Should the commit history be used to convey critical information to developers?

During a meeting regarding the rollback of a third-party SDK from the latest version it was noted that the our developers already flagged in the commit history that the latest version should not be used.

Some developers argued that this was a bad practice and it should have instead been noted either in the source file (i.e. // Don't upgrade SDK Version x.y.z, see ticket 1234) or in a project level README file. Others argued that since the commit history is part of the project documentation it is an acceptable location for such information since we should all be reading it anyway.

Should the commit history be used to convey critical information to other developers or should such information be duplicated to another location such as a project README or comments in the relevant source file?

11

If I was going to look at upgrading to a newer version of a third party SDK, the last place I’d look is in the history of the source control system.

If your product is using version 2.0 of an SDK and someone is interested in upgrading to 3.0, I don’t think it’s reasonable to think that they should look backwards in time in your source control system to find out that it’s not a good idea.
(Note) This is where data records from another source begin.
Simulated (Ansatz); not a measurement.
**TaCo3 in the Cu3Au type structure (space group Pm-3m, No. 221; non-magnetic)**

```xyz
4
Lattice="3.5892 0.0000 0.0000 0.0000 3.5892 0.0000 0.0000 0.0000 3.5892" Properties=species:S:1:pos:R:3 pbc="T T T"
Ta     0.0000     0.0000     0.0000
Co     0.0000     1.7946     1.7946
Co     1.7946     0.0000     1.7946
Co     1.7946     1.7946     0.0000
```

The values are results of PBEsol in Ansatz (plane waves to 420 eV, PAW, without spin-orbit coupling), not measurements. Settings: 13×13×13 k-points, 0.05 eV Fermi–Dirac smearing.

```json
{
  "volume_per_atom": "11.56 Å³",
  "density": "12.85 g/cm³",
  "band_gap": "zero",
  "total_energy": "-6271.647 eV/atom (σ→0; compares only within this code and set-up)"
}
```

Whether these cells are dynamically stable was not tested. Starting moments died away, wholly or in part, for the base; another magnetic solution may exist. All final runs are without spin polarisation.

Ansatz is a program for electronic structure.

Here, we have a team wiki that has a handful of pages with interesting info that every developer reads (coding conventions, how to set up a development environment to build the product, what third party stuff you need to install, etc). This is the sort of place that would be appropriate for a warning against upgrading a third party library.

8

It should be noted in the commit history but the absolute best place to put the notice is in the same place you define the dependency. If you have for example a maven .pom file that declares your artifact dependencies, I’d do something like:

<!-- Do not change the SDK version because it causes Foo crashes. For more detail see Issue #123 -->

Directly above your <dependency> line.

Issue #123 would include details about how it crashes, the version you updated to that caused the crashes, and it probably should then get added to your backlog again for revisiting later – it’s possible that there’s a yet again newer version that fixes the issue. Either automatically by editing the ticket, or manually yourself, it will email the team to let them know about the current issue now, and by being in the tracker it lets people find it again later.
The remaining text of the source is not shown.